Sunday 5 January 2020

Odds and sods

It’s been a while since I posted anything here – mainly because, in the midst of the turmoil of the autumn, I didn’t have anything startlingly original to say about what Watford could or should do to drag themselves out of the hole they’d got themselves into. Who knew that the answer would be something as simple as hiring an English head coach who knows the Premier League and how to stay in it? (Not that we’re actually out of the hole yet, of course, but we have at least started to build a ladder.)

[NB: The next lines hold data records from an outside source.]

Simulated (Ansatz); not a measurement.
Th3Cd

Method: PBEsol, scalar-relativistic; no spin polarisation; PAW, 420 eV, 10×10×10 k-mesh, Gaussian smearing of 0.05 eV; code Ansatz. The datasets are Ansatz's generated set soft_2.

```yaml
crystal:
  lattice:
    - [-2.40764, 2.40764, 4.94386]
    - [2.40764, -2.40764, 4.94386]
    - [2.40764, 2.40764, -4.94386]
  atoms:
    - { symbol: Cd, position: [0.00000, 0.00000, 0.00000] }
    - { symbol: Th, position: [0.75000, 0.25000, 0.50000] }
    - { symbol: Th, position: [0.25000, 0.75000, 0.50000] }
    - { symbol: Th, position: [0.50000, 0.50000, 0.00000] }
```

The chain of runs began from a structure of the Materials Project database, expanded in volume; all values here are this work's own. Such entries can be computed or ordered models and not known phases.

I still haven’t got anything particularly original to contribute, but here are a few random thoughts occasioned by yesterday’s topsy-turvy FA Cup tie:
  • Isn’t it great to hear ‘Z-Cars’ all the way through for a change? It’s almost worth paying the £10 just for the sax solo in the middle.
  • For anyone who’s been trumpeting Watford’s strength in depth, the line-up Pearson sent out against Tranmere was a bit of a wake-up call. Giving the players who busted a gut for the team over those four magnificent Christmas games the day off was absolutely understandable, but when you also discount the long-term injured, what’s left looked very much like a collection of odds and sods. In happier circumstances, yesterday’s team would have included the likes of Prödl, Cleverly, Welbeck and Janmaat, a core of battle-hardened pros who would have been much less likely to crumble under pressure in the latter stages.
  • Talking of pressure, it can’t be much fun when you’re a fringe player and a handful of cup ties are the only chance you get to prove what you can do. Isaac Success and Domingos Quina in particular seemed to be self-consciously auditioning for the first team yesterday, showing off their tricks and flicks whenever they could. Quina is pure class and mostly got away with it, not least because he balances the showy stuff with a furious competitiveness. As for Success, much of what he tried didn’t come off, and his best moments were those when he opted for simplicity and direct running.
  • Personally, I will be very surprised if both Success and Andre Gray are in the Premier League squad of 25 the club names at the end of the month. Success has been here three and half years now, and while he’s got something, the refusal of successive head coaches to trust him with anything more than cameo appearances speaks volumes. He needs regular football, and he’s not going to get it at Watford. A loan or sale in this transfer window would be best for all concerned.
  • As for Gray, he’s unfortunate to be stuck at a club that doesn’t play in a formation that suits him. Playing him as the lone striker yesterday just highlighted his limitations, as he was completely neutralised by a bog-standard lower-division lunk of a centre-half. His best spells at the club have come playing alongside Troy Deeney – the two of them built up a decent understanding for a spell early last season – but unless Pearson is tempted to revert to 4-4-2, then Gray is going to be stuck on the subs’ bench for the forseeable future. He too might be better off leaving, but I suspect Watford won’t let both him and Success go unless they can bring in another striker.
  • One player I’d expected to see in the line-up yesterday was Dimitri Foulquier, but instead he was loaned to Granada for the rest of the season a couple of days ago. I feel sorry for Foulquier. I saw him in the League Cup tie against Coventry and thought he looked like a decent full-back, solid and tidy. The club obviously saw something they liked, too, or they wouldn’t have recalled him after two seasons of loans and put him in the first-team squad, and both Gracia and Flores regularly included him in the 17. But he had the misfortune to make his league debut in the 8-0 drubbing at Man City, and copped some of the blame for the scoreline. After that, some fans were never going to give him a chance.
  • One final thought about players who might have expected to get a game against Tranmere: what the hell has happened to Marvin Zeegelaar? As far as I know, he’s still at the club (I’ve occasionally spotted his name in under-23 line-ups), but he doesn’t even get his name listed on the back of the programme any more. I know he turned out not to be the long-term solution at left-back he was intended to be, but I’d be intrigued to know what he’s done to be sent to purgatory.